The couple lives in Atlanta, Ga., where the band has relocated over the years, but Debbie, a native of Cheverly, Md., unquestionably, has remained devoted to rooting for the Redskins.
“My father was an extreme Redskins fan, and not like the kind that went to games, he was poor, but [his] family was Redskins’ lovers and it just trickled down to the rest of us,” Debbie said.
“One of the earliest memories he has was listening to the Redskins on the radio,” she said. “[The team] was kind of something that he and I had, we bonded over that, and that’s why it means so much to me.”
Williams never had the same kind of football devotion, growing up in Topeka, Kan., but supports the Chiefs and has adopted the Falcons in his new city. However, living with his wife has made him root for the Redskins on game days.
“He does love the Redskins,” Debbie said of Williams. “He doesn’t have a choice because he knows if they lose I’m going to be in a bad mood.”
“I was in Dallas at the airport,” Williams said, “and I went into this Cowboys store and I took a couple of pictures with this Cowboys hat on. We had a serious talk about that.”
According to Debbie, football season is the best time to be around the band. Everyone has their own team they root for and it’s always a topic of discussion, especially when they’re on tour.
“We see the affection people have — there’s a need to have loyalty to your team or your group,” said Debbie, who has “Hail to the Redskins” on her iPod. “I see the same intensity to your home team as you [give] to the band and the music that you hold.”
Williams said he’s mesmerized by how his wife picks out fans while the band tours. Driving in their car, which boasts a few Redskins magnets, Debbie will wave to others with jerseys on and always finds new people to interact with over the country.
“If you’re not born into it, you don’t really understand it,” Williams said.
He, along with the original band members, are preparing for the release of their new documentary called “Miracles Out Of Nowhere.”

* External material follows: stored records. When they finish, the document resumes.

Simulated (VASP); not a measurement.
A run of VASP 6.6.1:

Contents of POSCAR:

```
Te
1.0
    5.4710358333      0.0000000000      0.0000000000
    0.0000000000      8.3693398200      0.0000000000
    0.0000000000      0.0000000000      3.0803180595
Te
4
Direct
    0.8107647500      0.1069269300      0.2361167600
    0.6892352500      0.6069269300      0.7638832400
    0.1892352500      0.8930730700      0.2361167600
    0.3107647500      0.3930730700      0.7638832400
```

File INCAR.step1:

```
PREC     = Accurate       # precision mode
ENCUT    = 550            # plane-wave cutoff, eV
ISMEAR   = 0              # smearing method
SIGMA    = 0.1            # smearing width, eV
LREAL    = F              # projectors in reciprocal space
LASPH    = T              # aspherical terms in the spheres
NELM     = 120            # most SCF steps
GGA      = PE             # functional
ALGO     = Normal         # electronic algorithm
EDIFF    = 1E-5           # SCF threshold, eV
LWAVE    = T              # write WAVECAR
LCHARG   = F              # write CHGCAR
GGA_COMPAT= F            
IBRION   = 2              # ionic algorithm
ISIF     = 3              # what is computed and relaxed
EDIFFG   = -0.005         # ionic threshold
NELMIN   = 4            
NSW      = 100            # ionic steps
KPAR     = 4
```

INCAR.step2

“It’s about the original band, telling our story coming out of Topeka, Kansas,” he said. “It talks about the first five albums, coming from obscurity and the unlikely miracle of us succeeding, climbing up the mountain.”
So, you can expect to hear “Carry On My Wayward Son” and “Dust in the Wind” among their other classics in the film. It just might take some nudging from Debbie for Kansas to try out a version of “Hail to the Redskins.”